By OSEAH PHILEMON
TWO large Lae primary schools will have their classes suspended on April 30 – which is a week away – at the start of Term 2 because of lack of funds, the heads of the two schools warned yesterday.
The head teachers of Haikost and Gantom Primary Schools told the Post-Courier they have no money in their school accounts to continue operating. Willie Vilakiva, headmaster of the Haikost Primary School at 3-Mile Settlement, said the school had no money to continue operating. The school has about 800 children.
“ We have no money for public utilities like water and electricity, we cannot pay our security and our suppliers are after us to pay outstanding bills we accumulated since January,” Mr Vilakiva said. Mr Vilakiva said parents had also not paid the K150 compulsory project fee because they say that education is free and the National Government was paying for everything.
Gantom school headmistress Patricia Pere Kagai said her school would suspend classes from the beginning of Term 2 due to lack of funds. Ms Kagai said the Government’s free education had not arrived and parents had not paid any project fee saying the Government was paying for the fees. Gantom Primary School is located at West Taraka and has a student population of 1016.
Ms Kagai said the school had to absorb additional children when settlers were forced to vacate land around the mouth of the Markham River for the Lae port development as well as around Speedway area. This week, the 28 teachers from Gantom Primary School came close to not having their in-service training course due to lack of funds.
Thanks to the Rotary Club of Lae which donated supplies to them as well as refreshments the training program is now underway. The much politicised free education money from the National Government maybe helping children across Papua New Guinea but it is also making some parents turn away from helping their schools. The policy is also diverting attention away from the basic needs of the schools. The basic needs are desks, tables, reading books, sporting equipment among many more.

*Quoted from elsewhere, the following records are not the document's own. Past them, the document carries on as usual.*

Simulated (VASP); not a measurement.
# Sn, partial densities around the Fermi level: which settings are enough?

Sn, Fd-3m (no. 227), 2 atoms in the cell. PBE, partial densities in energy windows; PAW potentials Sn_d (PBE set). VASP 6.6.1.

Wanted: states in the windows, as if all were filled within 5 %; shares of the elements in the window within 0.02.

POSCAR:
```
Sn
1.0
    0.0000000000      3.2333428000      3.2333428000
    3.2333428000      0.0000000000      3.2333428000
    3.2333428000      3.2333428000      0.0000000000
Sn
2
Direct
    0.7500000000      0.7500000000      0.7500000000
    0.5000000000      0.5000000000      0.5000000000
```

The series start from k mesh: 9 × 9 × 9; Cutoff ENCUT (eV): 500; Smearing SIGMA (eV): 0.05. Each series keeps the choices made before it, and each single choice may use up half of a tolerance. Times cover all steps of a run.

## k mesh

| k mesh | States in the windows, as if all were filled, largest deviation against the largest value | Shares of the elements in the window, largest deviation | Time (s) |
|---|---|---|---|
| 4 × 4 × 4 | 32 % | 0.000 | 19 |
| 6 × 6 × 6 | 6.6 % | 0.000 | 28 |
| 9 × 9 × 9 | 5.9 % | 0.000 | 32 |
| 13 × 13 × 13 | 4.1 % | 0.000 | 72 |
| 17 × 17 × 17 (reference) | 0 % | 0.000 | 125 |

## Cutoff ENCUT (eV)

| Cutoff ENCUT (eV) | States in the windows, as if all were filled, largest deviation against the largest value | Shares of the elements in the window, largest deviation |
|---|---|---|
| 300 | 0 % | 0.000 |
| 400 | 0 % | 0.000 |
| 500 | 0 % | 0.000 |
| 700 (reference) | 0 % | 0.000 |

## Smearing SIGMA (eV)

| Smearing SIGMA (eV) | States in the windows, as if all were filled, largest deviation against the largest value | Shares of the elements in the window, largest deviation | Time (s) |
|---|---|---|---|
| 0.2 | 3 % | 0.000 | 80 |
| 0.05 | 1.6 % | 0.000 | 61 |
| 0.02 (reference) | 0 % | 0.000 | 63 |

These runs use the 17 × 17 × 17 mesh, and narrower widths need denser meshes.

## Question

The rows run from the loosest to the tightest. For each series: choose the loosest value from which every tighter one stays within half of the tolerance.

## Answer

For some schools that are well supported, the situation may not be so serious but for many it is a far worse situation. Outside the boundaries of Lae City there are 11 primary schools in a category labelled by education authorities as ‘Category C’ schools. Most if not all are located in the large squatter settlements that are sprawled right around the outskirts of the city.
The children who attend these schools come from families that live either just above or under the United Nation’s scale of “poverty line.” Their weekly income is grossly insufficient even to pay for a new set of uniforms for one child, let alone buy a packet of rice and a tinned fish for the family dinner.
Since the beginning of this year the Rotary Club of Lae has been donating books, desks and tables, sporting equipment among other materials to some of the schools to help them start the school year. The club has committed itself to helping all 11 schools in this category. It has sent word out to its sister clubs in Australia who generously donate goods in kind to the club for help. Then shipping containers started arriving at the Lae wharf and the Rotary wheel started spinning.
Now, visitors to the Haikost Primary School, Bowali Primary School, Ganton Primary School and others will notice a difference. Ms Kagai said yesterday that without the help of the Rotary Club of Lae she could not run the in-service training for her teachers this week. She said in-service training for this week was focusing on language and literature for primary schools.
The club donated eight boxes of primary school literacy books , including song books, stationery and refreshments for in-service training. “Thanks to Rotary we have more than enough for our teachers,” Ms Kagai said. At Haikost Primary School the club donated two classrooms of tables and chairs, whiteboards, 43 boxes of literacy books, exercise books and pens and pencils and netballs and footballs. At Bowali primary School the club donated 45 boxes of literacy books, pens and penscils. Help has arrived, thanks to the Rotary Club of Lae and its workholic members.
This week the flying super-star of the Rotary Club of Lae – Mark Flewin – made the special delivery to Gantom Primary School in West Taraka. This is his impression: “Now this is both sad and uplifting again as to how the managers of community places care so much about their community. The three schools in West Taraka have no money in the bank to run their offices and they desperately wanted to run their in service to learn and prepare for teaching their children in the coming year. Most other schools gave up and just had an extra week’s holiday but the three West Taraka schools had theirs at Gantom with no resources but a will in their heart to learn for their children. So Patricia Kagai the headmistress walked the business house streets trying to get some donation in kind for materials and refreshments for their in service. Only the Rotary Club of Lae came through and put some amazing smiles on the teachers by supplying enough stationery supplies and tea and coffee for them to complete their in service effectively.”
Ms Kagai sent a message to Mr Flewin to say: “Good morning Mark, my girls are enjoying use of items Rotary gave yesterday, they say thank you for saving us from sinking- may God bless you and we Love you Big One” Such is the picture around Lae for these schools. In order to get help headmasters and headmistresses must physically walk from door to door begging business houses for help.
Rotary is helping out but that alone – as much as it is welcome – will not be sufficient to sustain these schools. Free education or not, the schools have so many daily needs which need to be attended to in order to ensure children receive quality education.
The cargo cult mentality now planted in the heads of parents that the national government is paying for their children’s education has turned them away from their parental responsibilities towards their schools.